Does std::unordered_map::erase actually perform dynamic deallocation?


It isn't difficult to find information on the big-O time behavior of stl container operations. However, we operate in a hard real-time environment, and I'm having a lot more trouble finding information on their heap memory usage behavior.

In particular I had a developer come to me asking about std::unordered_map. We're allowed to be non-realtime at startup, so he was hoping to perform a .reserve() at startup time. However, he's finding he gets overruns at runtime. The operations he uses are lookups, insertions, and deletions with .erase().

I'm a little worried about that .reserve() actually preventing later runtime memory allocations (I don't really understand the explanation of what it does wrt to heap usage), but .erase() in particular I don't see any guarantee whatsoever that it won't be asking the heap for a dynamic deallocation when called.

So the question is what's the specified heap interactions (if any) for std::unordered_map::erase, and if it actually does deallocations, if there's some kind of trick that can be used to avoid them?


Solution

  • The standard doesn't specify container allocation patterns per-se. These are effectively derived from iterator/reference invalidation rules. For example, vector::insert only invalidates all references if the number of elements inserted causes the size of the container to exceed its capacity. Which means reallocation happened.
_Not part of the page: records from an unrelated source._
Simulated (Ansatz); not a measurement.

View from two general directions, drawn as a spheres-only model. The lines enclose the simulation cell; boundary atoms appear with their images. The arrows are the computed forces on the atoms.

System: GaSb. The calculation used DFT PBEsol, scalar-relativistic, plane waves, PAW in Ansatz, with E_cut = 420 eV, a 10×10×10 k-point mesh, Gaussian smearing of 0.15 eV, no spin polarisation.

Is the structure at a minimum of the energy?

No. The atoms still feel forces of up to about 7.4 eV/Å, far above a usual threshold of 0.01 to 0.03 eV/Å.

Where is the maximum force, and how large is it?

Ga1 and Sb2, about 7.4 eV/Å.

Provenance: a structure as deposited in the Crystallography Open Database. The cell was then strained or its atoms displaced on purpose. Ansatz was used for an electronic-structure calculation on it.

    By contrast, the only operations on unordered_map which invalidates references are those which actually remove that particular element. Even a rehash (which likely allocates memory) does not invalidate references (this is why reserve changes nothing).

    This means that each element must be stored separately from the hash table itself. They are individual nodes (which is why it has a node_type extraction interface), and must be able to be allocated and deallocated individually.

    So it is reasonable to assume that each insertion or erasure represents at least one allocation/deallocation.